In the video "Trigonometry | Gamedev Math" published by Natsu Games, the creator discusses the application of trigonometry in game development, specifically in the context of shooting mechanics in a top-down shooter game. The video explains the basics of trigonometry, including the unit circle, radians, and the trigonometric functions sine, cosine, and tangent, as well as their inverses.
The video begins by introducing trigonometry as the study of relationships between angles and sides of a triangle. The creator emphasizes the importance of understanding the unit circle, which has a radius of 1 and a circumference of 2π. Radians are used to measure angles, with 180 degrees being equivalent to π radians.
The creator then explains that trigonometry only works with right triangles, which have one angle measuring 90 degrees (or π/2 radians). The trigonometric functions sine, cosine, and tangent are introduced, along with the mnemonic "SOHCAHTOA" to remember their definitions: sine is the ratio of the opposite side to the hypotenuse, cosine is the ratio of the adjacent side to the hypotenuse, and tangent is the ratio of the opposite side to the adjacent side.
The video demonstrates how these trigonometric functions can be applied to game development using the example of a top-down shooter game, where the player aims and shoots at a reticle. The creator explains how the position of the reticle relative to the player character can be used to determine the angle at which the player wants to shoot. By using the tangent function and its inverse, the angle can be calculated, and the sine and cosine functions can be used to scale the projectile's speed properly.
To implement a shotgun-style weapon with a spread of projectiles, the creator suggests generating additional angles around the original angle and repeating the process for each projectile. The video also notes that it's helpful to work with degrees when setting up values in a game engine and then converting to radians as needed in code.
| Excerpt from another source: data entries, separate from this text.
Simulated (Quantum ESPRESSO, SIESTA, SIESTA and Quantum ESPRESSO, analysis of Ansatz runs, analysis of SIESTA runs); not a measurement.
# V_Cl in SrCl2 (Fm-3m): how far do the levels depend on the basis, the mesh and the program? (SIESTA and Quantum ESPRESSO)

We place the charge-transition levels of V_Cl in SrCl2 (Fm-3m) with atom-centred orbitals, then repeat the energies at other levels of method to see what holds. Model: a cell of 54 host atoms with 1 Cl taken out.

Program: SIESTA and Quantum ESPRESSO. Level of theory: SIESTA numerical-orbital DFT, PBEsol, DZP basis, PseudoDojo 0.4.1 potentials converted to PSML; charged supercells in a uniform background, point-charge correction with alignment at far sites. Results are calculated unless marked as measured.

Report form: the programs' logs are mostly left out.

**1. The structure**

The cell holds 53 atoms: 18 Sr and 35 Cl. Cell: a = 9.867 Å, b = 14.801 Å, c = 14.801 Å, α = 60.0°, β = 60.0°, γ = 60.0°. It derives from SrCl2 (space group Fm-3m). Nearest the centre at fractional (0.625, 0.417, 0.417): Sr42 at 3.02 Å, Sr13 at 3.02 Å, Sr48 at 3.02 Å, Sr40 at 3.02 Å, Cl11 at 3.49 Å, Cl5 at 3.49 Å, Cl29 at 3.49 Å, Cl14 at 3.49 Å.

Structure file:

The creator briefly mentions spherical coordinates as a way of describing positions in Cartesian space using radiuses, angles, and trigonometric functions. The video concludes by encouraging viewers to think about how trigonometry can be applied to other game development problems involving circles or angles and to ask questions in the comments if they need further clarification.
Throughout the video, the creator provides clear explanations and visual aids to help viewers understand the concepts being discussed. While the video does not delve deeply into advanced trigonometry topics, it serves as a practical introduction to the subject and its applications in game development.